Taoiseach confirms citizens will have role in legislation
Dáil reform package to be announced today
The chamber at Leinster House. One of the key elements of the Dáil reform package will be the introduction of pre-legislation hearings involving members of the public who have a particular expertise or interest in particular pieces of legislation.
Taoiseach Enda Kenny has confirmed that the involvement of citizens in the legislative process will be a key element in the Dáil reform package to be announced today.
Speaking to reporters after an event at Google headquarters in Dublin yesterday, Mr Kenny said a radical new departure in Irish democracy was about to take place.
One of the key elements of the Dáil reform package will be the introduction of pre-legislation hearings involving members of the public who have a particular expertise or interest in particular pieces of legislation.
This innovation will take place whether or not the electorate votes to abolish the Seanad but other elements of the reform package will only come into effect if the Upper House is abolished.
Most of yesterday’s Cabinet meeting was taken up with a discussion on the reform package. Under the plan the Dáil will sit for longer, beginning at 12.30pm on a Tuesday rather than 2pm and starting at 9.30am rather than 10.30am on Wednesdays and Thursdays, with Friday sittings every fortnight rather than once a month.
A Government spokesman said later that the core objective was to enhance the legislative process and to improve accountability.
He said the introduction of pre-legislation hearings would represent an innovative way of involving the citizen in the formulation of legislation.
The spokesman said that another important element of the package would be an improvement in the way legislation was progressed right through the process with more efficient use of Dáil time and greater scrutiny by committees.
He rejected claims that the new process would be cumbersome and involve long delays in the processing of legislation.
“Under the new system of public involvement there will be seven stages in the legislative process compared to nine stages that now take place as legislation is progressed through both Houses of the Oireachtas,” he said.
“The result will be that the legislative system will be more efficient as well as consultative,” he added.
The hearings that took place during the Protection of Life During Pregnancy Bill will be the template for the new system.
Michael McDowell, one of the leaders of Democracy Matters, the civil society campaign to retain the Seanad, yesterday dismissed the Dáil reform package.
“That is the greatest joke of all time, all committees in the Dáil are subject to a party whip and if the Minister doesn’t want Michael McDowell in there at that hearing, I won’t be called,” he told Pat Kenny on Newstalk.
In response, a Government spokesman said that Oireachtas committees had shown complete independence about who they called to give evidence in the past and they would undoubtedly do so in the future.
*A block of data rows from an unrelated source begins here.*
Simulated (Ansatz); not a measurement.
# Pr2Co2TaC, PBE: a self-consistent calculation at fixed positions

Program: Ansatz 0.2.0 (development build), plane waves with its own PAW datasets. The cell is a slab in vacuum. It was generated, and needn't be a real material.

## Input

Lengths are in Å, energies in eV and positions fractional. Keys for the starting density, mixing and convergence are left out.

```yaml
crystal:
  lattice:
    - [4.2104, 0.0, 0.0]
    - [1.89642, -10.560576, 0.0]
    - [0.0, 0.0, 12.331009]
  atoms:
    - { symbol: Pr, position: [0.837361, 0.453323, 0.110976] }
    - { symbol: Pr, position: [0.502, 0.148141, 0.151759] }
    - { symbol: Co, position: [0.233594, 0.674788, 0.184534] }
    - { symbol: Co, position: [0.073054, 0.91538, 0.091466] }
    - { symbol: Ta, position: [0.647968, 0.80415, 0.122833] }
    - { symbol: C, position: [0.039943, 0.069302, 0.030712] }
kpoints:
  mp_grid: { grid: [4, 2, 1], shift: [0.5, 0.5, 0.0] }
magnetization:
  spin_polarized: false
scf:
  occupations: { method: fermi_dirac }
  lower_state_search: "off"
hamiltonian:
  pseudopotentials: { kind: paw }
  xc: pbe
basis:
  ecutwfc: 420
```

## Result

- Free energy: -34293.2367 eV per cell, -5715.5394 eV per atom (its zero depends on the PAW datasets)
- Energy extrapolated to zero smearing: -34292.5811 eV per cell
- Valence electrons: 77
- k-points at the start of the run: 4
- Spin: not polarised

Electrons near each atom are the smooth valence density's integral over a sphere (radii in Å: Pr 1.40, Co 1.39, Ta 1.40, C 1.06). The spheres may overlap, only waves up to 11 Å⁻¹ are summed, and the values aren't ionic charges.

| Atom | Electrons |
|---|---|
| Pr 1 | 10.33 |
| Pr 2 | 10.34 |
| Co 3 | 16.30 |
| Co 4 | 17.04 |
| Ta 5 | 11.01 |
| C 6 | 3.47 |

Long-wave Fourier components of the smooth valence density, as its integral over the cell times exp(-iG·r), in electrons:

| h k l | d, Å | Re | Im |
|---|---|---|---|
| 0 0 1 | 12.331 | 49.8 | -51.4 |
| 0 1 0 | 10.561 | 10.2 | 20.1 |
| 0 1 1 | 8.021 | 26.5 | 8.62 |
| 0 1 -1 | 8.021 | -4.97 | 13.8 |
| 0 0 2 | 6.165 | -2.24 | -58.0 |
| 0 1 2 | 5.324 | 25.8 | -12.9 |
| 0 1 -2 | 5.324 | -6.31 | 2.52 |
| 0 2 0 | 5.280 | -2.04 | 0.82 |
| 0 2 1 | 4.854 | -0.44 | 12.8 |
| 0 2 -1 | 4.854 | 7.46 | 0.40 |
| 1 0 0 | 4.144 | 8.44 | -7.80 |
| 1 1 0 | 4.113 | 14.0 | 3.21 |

Also yesterday former government minister Barry Desmond said there was a need for more parliamentary scrutiny of legislation but the proper venue for that was in a chamber democratically elected by the people, not an unelected elite in the Seanad.
He said that he had long experience of participating in Seanad elections having voted in every election since 1954.
“On many occasions I had the quite undemocratic entitlement to seven votes in a general election – one for the Dáil, the five Seanad panels and another one as an NUI graduate,” said Mr Desmond, who is campaigning for abolition with the One House group.